The New Zealand government needs to prepare itself for compensation claims as houses could be left uninsurable thanks to rising sea-levels.
Dr Jan Wright, parliamentary commissioner for the Environment, warned MPs that they need to consider the consequences of rising sea-levels now as customers grapple with insurance issues.
“When houses become uninsurable, or insurance becomes unaffordable, or there are certain restrictions put into policies, people are going to be very upset,” Dr Wright said, according to RadioNz.co.nz.
"And so if there are claims of compensation, how does that break down between local government and central government? I just think it's not too early to start to think about those issues.”
In a report delivered to government last year, Wright identified at least 9000 homes across New Zealand that were located less than 50cm above spring high tides.
Dr Wright drew comparisons with Christchurch which saw government pay compensation for those uninsured or underinsured.
“You just need to look at the red zone in Christchurch where people who were uninsured, the government still needed to pay out some money in the end," Dr Wright continued.
In her submission to government, Dr Wright quoted Mark Carney, governor of the Bank of England, as time is running out to address some issues.
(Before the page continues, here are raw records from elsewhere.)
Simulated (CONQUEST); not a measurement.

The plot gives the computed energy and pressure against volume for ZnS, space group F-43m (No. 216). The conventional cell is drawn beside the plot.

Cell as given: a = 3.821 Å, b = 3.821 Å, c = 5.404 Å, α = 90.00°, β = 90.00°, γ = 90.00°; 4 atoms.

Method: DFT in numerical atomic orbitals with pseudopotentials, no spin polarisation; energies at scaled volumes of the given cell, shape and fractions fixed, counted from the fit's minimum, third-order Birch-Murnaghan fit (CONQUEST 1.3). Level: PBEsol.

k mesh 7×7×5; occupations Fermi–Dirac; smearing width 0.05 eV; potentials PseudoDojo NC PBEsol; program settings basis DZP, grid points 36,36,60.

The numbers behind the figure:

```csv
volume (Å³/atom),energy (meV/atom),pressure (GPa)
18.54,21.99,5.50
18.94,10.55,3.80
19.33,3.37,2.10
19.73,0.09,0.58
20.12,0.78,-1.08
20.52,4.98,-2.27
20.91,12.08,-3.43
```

“The combination of the weight of scientific evidence and the dynamics of the financial system suggest that, in the fullness of time, climate change will threaten financial resilience and longer-term prosperity,” Carney said.
“While there is still time to act, the window of opportunity is finite and shrinking.”
Dr Wright also called for real estate agents to include the risk of sea-level rise or flooding when selling a property so that prospective owners could be more informed.